According to the commission's report "absolute child poverty increased by 300,000 between 2010-11 and 2012-13" and "independent experts expect child poverty to increase significantly over the next few years". It also says that "working poverty after housing costs is rising".
It says 1.4 million children are now in "relative poverty" due to the effects of rising rents and mortgage costs since 2010, despite the rate of relative poverty in the general population falling to its lowest level since 1984.
The report also says that 20% of Scottish children and 24% of Welsh children live in absolute poverty.
It also offers a series of recommendations that - if implemented by 2020 - would "prevent Britain becoming a permanently divided society and ensure there is a social recovery alongside the economic recovery".

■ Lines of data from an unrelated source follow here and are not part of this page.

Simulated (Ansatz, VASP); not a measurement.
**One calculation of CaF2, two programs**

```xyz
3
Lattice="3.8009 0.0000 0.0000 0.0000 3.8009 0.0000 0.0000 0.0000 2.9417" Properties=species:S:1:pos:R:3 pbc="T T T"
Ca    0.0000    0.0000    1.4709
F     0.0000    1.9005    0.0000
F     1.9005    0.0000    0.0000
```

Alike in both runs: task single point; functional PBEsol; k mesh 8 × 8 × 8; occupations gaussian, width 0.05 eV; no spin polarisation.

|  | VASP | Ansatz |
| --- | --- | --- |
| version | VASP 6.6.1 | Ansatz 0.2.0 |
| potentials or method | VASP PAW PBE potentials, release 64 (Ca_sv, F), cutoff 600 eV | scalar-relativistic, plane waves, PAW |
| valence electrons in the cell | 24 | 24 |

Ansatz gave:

The recommendations include:
- Reform child poverty targets
- 'Working poor' exempted from austerity measures
- Higher pay for the best teachers to go to the most challenging schools
- All children to be school-ready at age five by 2025
- National parenting campaign to be launched
- Illiteracy and innumeracy ended for primary-school leavers by 2025
- Long-term youth unemployment ended by 2020
- Britain to become a Living Wage country by 2025
- Number of housing options increased
- Unpaid internships ended by 2020
- Cap on student numbers at individual universities to be removed
Mr Milburn told BBC Breakfast the risk is that young people today "simply do not have the opportunity to progress".
And speaking to BBC Radio 4's Today programme, he also said that what was needed in government was a "more rounded sense of what makes people poor".
He added: "What every political party needs to do is reconcile very good social ends and fiscal and other policies they want to pursue.
"It is no good willing the ends and not willing the means."
It proposes that the UK government give the Office for Budget Responsibility "a new role to report on the poverty and social mobility impacts of budgets", as well as advocating that "all political parties come forward with a clear set of plans before the election next year for what they will cut and how they will avoid negative impacts on social mobility and child poverty".
Prominent in the areas considered by the commission is the question of housing - the report says 20.8% of families with children are now renting private accommodation, up from 5.7% in 1988.
The commission recommends combating the "poverty premium", which "forces the poorest families to pay the highest prices for life's essentials", by extending the Warm Homes Discount (which gives a discount on energy bills to some low-income families with children) and the Green Deal (which provides loans to households for to insulate their property and cut heating costs).
It says the government should work with other suppliers to "standardise access to discounts".
Mr Milburn said the aim of government policies should be to get people "from welfare to work and then from low-pay to living-pay".
'Plainly absurd'
The commission says the next government's goal should be to end youth unemployment by 2020. It argues a 'Day One' re-engagement service for those who enter the job market for the first time or lose a job should be introduced, and by 2020 half of all employers with more than ten employees should be offering apprenticeships.
The report also claims five million people currently earn less than a living wage.
He said that Labour's promise to raise the minimum wage to £8 an hour by 2020 was a "good step forward", but "not as ambitious as one would hope it would be", adding that if the "historic trend" in minimum wage rises had continued since 2008, the rate would be £8.23 an hour by 2020.
But Ian Murray, Labour's shadow minister for trade and investment, said: "Labour's pledge to raise the National Minimum Wage to £8 in 2019 is good news for millions of people across the country. To suggest otherwise is plainly absurd. We are the party that introduced the minimum wage and Labour is the only major party with a plan to strengthen it further."
Mr Milburn also criticised Chancellor George Osborne for promising to freeze working-age benefits for 2 years, saying this would have a negative impact on the "working poor".
Matthew Reed, chief executive of the Children's Society, said that a failure to end child poverty by 2020 would be a "national disgrace" that reflected "repeated failures by successive governments to back up words with action.
And Barnardo's Javed Khan said: "It's shocking that poverty looms for a record number of children by 2020, no matter how hard their families work. Surely now it's time for the UK Government to change its 'slash and burn' approach to welfare reform."